My book states that it depends upon "The number of photons of same frequency or wavelength ABSORBED or EMITTED" From what I understood, if many hydrogen atoms within the discharge tube EMIT the same wavelength, then, on passing the radiation through a prism, these waves will overlap on the photographic plate (Because all of them will get deflected to the same extent by the prism). Hence increasing the intensity. Is my understanding correct? Secondly, how can the number of photons of the same wavelength ABSORBED create any difference in the intensity of spectral lines? As far as I know, absorption only results in black lines on the bright background corresponding to the absorbed wavelengths.
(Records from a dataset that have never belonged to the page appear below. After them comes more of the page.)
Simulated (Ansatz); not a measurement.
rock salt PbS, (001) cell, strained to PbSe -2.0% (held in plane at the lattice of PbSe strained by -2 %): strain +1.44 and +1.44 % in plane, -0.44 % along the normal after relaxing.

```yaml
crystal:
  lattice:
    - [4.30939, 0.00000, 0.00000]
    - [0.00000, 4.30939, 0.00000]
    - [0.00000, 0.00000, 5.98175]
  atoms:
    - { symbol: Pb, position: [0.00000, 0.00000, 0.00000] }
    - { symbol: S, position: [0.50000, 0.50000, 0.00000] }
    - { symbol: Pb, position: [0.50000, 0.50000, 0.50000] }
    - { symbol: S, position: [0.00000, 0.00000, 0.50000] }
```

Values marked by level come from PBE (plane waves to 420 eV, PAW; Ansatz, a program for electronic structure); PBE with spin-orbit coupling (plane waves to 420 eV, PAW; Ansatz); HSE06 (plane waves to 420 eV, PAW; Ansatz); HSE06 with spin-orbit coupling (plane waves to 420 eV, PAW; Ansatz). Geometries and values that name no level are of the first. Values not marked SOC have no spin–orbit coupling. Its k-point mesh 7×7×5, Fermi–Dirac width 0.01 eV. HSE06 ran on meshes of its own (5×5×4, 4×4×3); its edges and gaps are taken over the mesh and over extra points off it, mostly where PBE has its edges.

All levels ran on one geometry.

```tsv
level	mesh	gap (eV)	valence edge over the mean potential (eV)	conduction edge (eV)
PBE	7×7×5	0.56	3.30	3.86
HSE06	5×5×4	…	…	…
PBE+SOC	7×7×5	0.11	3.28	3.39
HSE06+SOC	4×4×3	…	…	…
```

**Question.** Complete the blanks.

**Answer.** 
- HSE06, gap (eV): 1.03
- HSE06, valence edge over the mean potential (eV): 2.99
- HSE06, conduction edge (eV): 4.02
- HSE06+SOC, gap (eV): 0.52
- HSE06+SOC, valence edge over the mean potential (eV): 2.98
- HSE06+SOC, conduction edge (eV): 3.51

We are not sure of the complete context. In simple words, the intensity is proportional to the number of photons impinging on the detector per unit area. This also implies that we can measure the power (in Watts) of the radiation, which is proportional to the number of photons. One can say that a laser is a high intensity source because a lot of photons impinge on a small area.
A high intensity spectral (absorption or emission) indicates that transition occurred in a larger number of atoms i.e. that electronic transition occurred in a large population of atoms.
A more rigorous definition is provided by IUPAC:
spectral radiant intensity, I The radiation intensity, I at wavelength λ per unit wavelength interval. The SI unit is W m−1 sr−1, but a commonly used unit is W nm−1 sr−1
Note that sr symbol indicates the solid angle measured in steradians.
The answer "The number of photons of same frequency or wavelength ABSORBED or EMITTED" from your book is a general way of saying when spectral lines are brighter (or darker). Your understanding of this general mechanism is (I think) mostly correct.
From what I understand, the differences in intensity of different spectral lines, however, is related to two (possibly more) things:
1) If a photon hits an atom (or molecule) and that photon has the exact energy needed to excite that atom does not necessarily means that the photon WILL be absorbed. There is an absorption probability associated with each energy transition. For example, one transition might have a 80% probability of absorption, while another has 0% (because the transition is forbidden).
2) Another factor that influences intensity is related to what state the system is in. For example, if two transitions, lets call them 0->2 and 1->2 both have a 100% probability of adsorption, but all the atoms/molecules are in state 0, then the 1->2 transition will not happen. That is, it will be dark/low intensity.
I hope this is helpful.